September 6, 2010

Ground Zero Mosque

Asked recently about the so-called Ground Zero Mosque, Governor Quinn responded that “there are special places on earth that should have a zone of solemnity around them,” including Lower Manhattan near the World Trade Center site. “I would strongly urge those who are thinking of putting a mosque within that zone to rethink their position,” he added. Our cities would die if we followed this approach.

I grew up in New York, and I’ve spent lots of time in Lower Manhattan both before and after 2001. In 1989 I toiled all summer in One Liberty Plaza, which was heavily damaged in the September 11th attacks. Back then the neighborhood around the World Trade Center was anything but solemn. Office buildings and landmarks shared the streets with cheap gift shops, fast food joints and knockoff electronics stores. Sidewalks teemed with bankers, hustlers, and everyone in between.

It’s the same today. You can look for yourself – Google’s Streetview feature shows that the streets surrounding Ground Zero have barely changed. There is no “zone of solemnity” anywhere to be seen. The Ground Zero site is bordered by un-solemn places like Burger King, DJ Hair Salon, and the Century 21 Department Store – “the #1 Discount Store in N.Y.C.” Further back are strip clubs like the Pussycat Lounge or, if that’s not your thing, churches serving every denomination, including the famous Trinity Church, as well as Buddhist temples, synagogues, and, yes, mosques.

Nestled within this lively, eclectic scene is the site of the proposed Park51 Islamic community center. It’s an older building that was most recently a Burlington Coat Factory. Stand on the sidewalk in front of the building and you would never know you were within a mile of Ground Zero, the Brooklyn Bridge, the Statue of Liberty, or any other New York landmark. Next door to Park51 is the Dakota Roadhouse, a bar with a 4am liquor license and the slogan “Where too much is never enough.” An Islamic center next to a cowboy bar – isn’t that the whole idea of this country in a nutshell?

None of this is meant to diminish the tragedy of September 11 in the slightest. But the best way to deal with tragedy, even a tragedy as awful as terrorists crashing hijacked jet planes full of innocent people into America’s biggest skyscrapers, is to never let it win. The Constitution unequivocally protects freedom of religion in this country; government simply has no business favoring some religions over others. If the government thinks it’s insensitive to build an Islamic center anywhere within a few blocks of Ground Zero, then it’s insensitive to keep Trinity Church there, also.

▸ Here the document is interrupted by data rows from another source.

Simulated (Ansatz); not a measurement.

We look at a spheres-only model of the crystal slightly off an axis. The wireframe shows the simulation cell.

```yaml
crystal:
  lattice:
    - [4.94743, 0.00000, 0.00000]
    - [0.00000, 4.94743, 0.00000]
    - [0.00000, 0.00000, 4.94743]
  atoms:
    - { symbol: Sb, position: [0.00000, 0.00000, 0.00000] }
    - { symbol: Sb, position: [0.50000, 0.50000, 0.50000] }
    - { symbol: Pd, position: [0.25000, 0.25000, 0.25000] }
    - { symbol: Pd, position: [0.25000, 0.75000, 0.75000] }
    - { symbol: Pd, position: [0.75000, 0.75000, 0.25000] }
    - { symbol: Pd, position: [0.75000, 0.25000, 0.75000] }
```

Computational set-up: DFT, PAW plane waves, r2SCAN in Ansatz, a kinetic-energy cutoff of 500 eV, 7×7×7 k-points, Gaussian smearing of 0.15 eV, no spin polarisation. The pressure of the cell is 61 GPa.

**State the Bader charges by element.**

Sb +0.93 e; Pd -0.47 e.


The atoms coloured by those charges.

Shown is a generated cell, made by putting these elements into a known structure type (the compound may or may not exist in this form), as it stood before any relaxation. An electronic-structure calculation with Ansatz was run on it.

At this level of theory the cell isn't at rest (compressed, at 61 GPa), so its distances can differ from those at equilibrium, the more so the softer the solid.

When we build our cities we should follow that common sense approach. No good can come from excluding entire groups from vaguely-defined “zones of solemnity” we construct around sites of urban tragedy, especially in dense, vibrant places like Lower Manhattan. There is no zone of solemnity in Chicago memorializing the Great Fire of 1871, for example, or the terrible 1915 Eastland disaster that killed over 800 innocent people. The Loop is the thriving district it is today precisely because Chicago didn’t stop on those days.

Think of it this way: the Bank of Japan’s New York headquarters are across the street from One Liberty Place. The Deutsche Bank Building, heavily damaged in the attacks, was next to the Twin Towers. Of course, nobody bats an eyelash that our World War II enemies had their banks on sites straddling Ground Zero. We’re bigger than that.